The Wedding Date by Jasmine Guillory
Two strangers hit it off and pretend to date for the sake of a wedding. Initially, I was turned off because this trope has been done. I mean done, done. Well done steak, shaking the table while you cut it done.
However, Guillory puts a fresh, glossy spin on the classic rom-com trope in The Wedding Date. Prior to this, it had been a long time since I’d read a romance novel. They reminded me so strongly of middle and high school.
Not because I found them sophomoric but because they were cheap and plentiful back then so I bought them above other things. As an adult, I became too cynical and jaded to lose myself in meet cutes so I traded them in for darker genres and never looked back.
However, I couldn’t resist a contemporary romance novel by a Black woman with a Black main character that kept popping up on my timeline.
Synopsis
Alexa Monroe is witty, successful, and single. She can’t believe her luck when she finds herself literally stuck in an elevator with equally witty, successful, and single Drew Nichols. The two hit it off and make the rash decision to pretend to be dating and attend a wedding.
Not just anybody’s wedding but his ex-girlfriend’s wedding. What was supposed to be one fun night turns into a complex long-distance love affair. They both live fast-paced lives as young professionals but can’t help giving it a try because what if this could be it.

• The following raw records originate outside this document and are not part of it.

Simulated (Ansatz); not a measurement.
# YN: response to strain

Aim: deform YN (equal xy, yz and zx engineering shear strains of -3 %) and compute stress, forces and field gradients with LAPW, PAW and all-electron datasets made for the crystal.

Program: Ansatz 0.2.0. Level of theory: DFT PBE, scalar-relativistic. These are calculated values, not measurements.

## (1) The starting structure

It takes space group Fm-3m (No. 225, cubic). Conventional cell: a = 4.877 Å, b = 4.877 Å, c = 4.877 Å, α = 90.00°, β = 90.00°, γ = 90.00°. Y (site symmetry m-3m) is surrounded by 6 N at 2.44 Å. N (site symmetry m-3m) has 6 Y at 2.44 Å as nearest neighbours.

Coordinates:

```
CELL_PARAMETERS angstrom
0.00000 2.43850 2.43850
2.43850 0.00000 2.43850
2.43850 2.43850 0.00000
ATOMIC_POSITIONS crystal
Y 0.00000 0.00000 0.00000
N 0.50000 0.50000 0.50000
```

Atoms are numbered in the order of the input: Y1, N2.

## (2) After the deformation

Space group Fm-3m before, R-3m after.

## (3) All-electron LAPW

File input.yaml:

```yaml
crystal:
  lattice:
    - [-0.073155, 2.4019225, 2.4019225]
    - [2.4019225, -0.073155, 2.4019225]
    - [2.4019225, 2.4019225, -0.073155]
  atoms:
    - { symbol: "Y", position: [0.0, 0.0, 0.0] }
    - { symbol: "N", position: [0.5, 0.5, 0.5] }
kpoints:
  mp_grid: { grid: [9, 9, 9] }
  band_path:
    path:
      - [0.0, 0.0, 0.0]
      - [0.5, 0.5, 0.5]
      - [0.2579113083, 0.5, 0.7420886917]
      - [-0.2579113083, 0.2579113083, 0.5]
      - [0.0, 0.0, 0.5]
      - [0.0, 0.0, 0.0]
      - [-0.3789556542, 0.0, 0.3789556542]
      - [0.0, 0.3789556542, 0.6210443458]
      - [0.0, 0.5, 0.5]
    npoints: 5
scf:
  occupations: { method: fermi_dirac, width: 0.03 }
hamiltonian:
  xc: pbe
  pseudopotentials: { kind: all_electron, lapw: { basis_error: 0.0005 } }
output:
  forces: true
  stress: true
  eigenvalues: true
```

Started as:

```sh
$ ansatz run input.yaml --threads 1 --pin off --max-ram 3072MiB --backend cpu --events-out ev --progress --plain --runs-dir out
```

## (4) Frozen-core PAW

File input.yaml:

Throughout three hundred pages they stumble through meetups, call it offs, and steamy encounters all because they bumped into each other at the right place at the right time. It could all be so simple but these two are determined to make it hard.
My Review
I enjoyed the realistic layer of long-distance. Too often these stories are neatly confined to a small town where the characters live half a mile from each other and frequent the same coffee shop.
Guillory makes a point through their interactions to show how arduous long-distance love can be. I mean, be for real, what’s the likelihood of the love of your life living in the same city, state, or even country?
I also appreciated the author addressing elements of interracial dating. It never gets too heavy but there’s one scene where Alexa points out the very real difference between Drew’s relationship with the law and her own.
She bluntly explains that “he is born with the benefit of the doubt that black people never get.” It is inevitable to be in an interracial relationship and not start unpacking privilege. Guillory does a good job of sprinkling moments like this throughout the story without race becoming the focal point of their relationship.
They eat a lot in this book. There’s nothing crazy about it, it’s just comical. At one point I said to myself, “damn they’re eating again?!”
My husband and I center most of our quality time around food, so it was relatable but still. The “hot dates” in this book revolve around descriptions of food or the bedroom.
Would I Recommend This Book?
Yes, would recommend it! The Wedding Date is cute. It’s a really good vacation or beach read that you can put down and easily jump back in. The writing is fun and the characters are smart and sexy.